In addition to the seven named Defendants, there were sixteen additional selling unitholders (collectively with Defendants, "Sellers").

B. Facts

The facts are drawn from the complaint in Superior Court C.A. No. N12C-11-053-DFP (the "Superior Court Complaint" or "Complaint") and the exhibits to the complaint in Court of Chancery C.A. No. 7975-VCP (the "Court of Chancery Complaint"), including the Purchase Agreement, the Buyer's notice of claim, and the Sellers' response to the notice of claim. Neither party objects to the Court taking judicial notice of the Court of Chancery Complaint and its exhibits. I therefore consider these documents as evidence. See In re Gen. Motors (Hughes) S'holders Litig., 897 A.2d 162, 169 (Del. 2006) (noting that, on a motion to dismiss under Rule 12(b)(6), "[t]he trial court may also take judicial notice of matters that are not subject to reasonable dispute").
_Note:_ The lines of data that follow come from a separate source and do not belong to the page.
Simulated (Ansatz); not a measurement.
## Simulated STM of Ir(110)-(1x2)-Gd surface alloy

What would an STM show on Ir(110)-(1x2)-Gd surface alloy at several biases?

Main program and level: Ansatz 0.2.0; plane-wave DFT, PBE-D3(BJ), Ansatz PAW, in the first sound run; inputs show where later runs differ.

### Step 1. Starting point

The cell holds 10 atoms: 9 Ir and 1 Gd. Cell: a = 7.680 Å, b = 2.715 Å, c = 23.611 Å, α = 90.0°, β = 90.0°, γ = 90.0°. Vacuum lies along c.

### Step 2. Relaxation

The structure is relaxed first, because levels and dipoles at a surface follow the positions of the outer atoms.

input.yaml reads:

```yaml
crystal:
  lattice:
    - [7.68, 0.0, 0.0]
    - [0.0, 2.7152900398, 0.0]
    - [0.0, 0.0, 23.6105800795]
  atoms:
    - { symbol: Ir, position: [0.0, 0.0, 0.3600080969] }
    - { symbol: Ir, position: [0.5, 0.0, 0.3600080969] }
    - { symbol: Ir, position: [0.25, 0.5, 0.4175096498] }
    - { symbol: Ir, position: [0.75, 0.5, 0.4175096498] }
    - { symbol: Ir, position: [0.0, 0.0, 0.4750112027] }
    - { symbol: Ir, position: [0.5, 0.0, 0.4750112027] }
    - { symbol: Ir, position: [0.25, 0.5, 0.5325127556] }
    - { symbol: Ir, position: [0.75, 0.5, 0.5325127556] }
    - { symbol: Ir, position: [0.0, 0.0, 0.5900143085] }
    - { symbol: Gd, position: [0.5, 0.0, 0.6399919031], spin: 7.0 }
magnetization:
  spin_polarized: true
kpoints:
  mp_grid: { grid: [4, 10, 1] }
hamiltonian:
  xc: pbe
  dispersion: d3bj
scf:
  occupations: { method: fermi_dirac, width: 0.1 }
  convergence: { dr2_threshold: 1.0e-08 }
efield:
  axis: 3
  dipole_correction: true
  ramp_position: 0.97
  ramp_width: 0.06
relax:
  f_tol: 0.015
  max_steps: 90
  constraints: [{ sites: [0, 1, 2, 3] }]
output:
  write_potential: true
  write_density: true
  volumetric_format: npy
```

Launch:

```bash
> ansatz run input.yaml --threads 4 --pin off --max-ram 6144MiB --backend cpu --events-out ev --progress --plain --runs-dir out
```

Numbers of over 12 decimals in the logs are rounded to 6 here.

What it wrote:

Iron Data provides software-based products to automate and manage complex processes for government and commercial customers. One of the Company's long-term customers is the Social Security Administration ("SSA"). The Company has processed more than 90% of the disability claims in the United States due to a sole source contract with the SSA. For approximately thirty years, the SSA has used a system known as the Disability Case Management, or DCM, system. The SSA recently replaced the DCM system with a new system, the Disability Case Processing System, or DCPS. In 2010, the SSA selected Lockheed Martin Corporation ("Lockheed") as the prime contractor to implement the new DCPS system. Iron Data has a subcontract agreement with Lockheed for this work. The subcontract provides for pricing on a "firm fixed price" basis. In fact, in the Company's more than twenty years of experience with the SSA, the SSA has awarded purchases of software products and related services only on a firm fixed price basis, as opposed to on a "time and materials" basis.

Compl. ¶¶ 1-2.

Also in 2010, Iron Data determined to pursue potential acquirers. The Buyer ultimately purchased all outstanding securities of the Company from the Sellers for $175 million (the "Transaction"). These parties entered into a purchase agreement on May 9, 2011 (the "Purchase Agreement" or "Agreement"). The Purchase Agreement named Thompson Street and Anvil as "Sellers' Representatives." Among other things, it provided for indemnification by the Sellers in certain circumstances, including for a breach of Iron Data's representations and warranties. The parties placed approximately $10 million of the purchase price and certain shares of stock in escrow to cover any indemnification claims. The escrow funds are governed by a separate agreement (the "Escrow Agreement").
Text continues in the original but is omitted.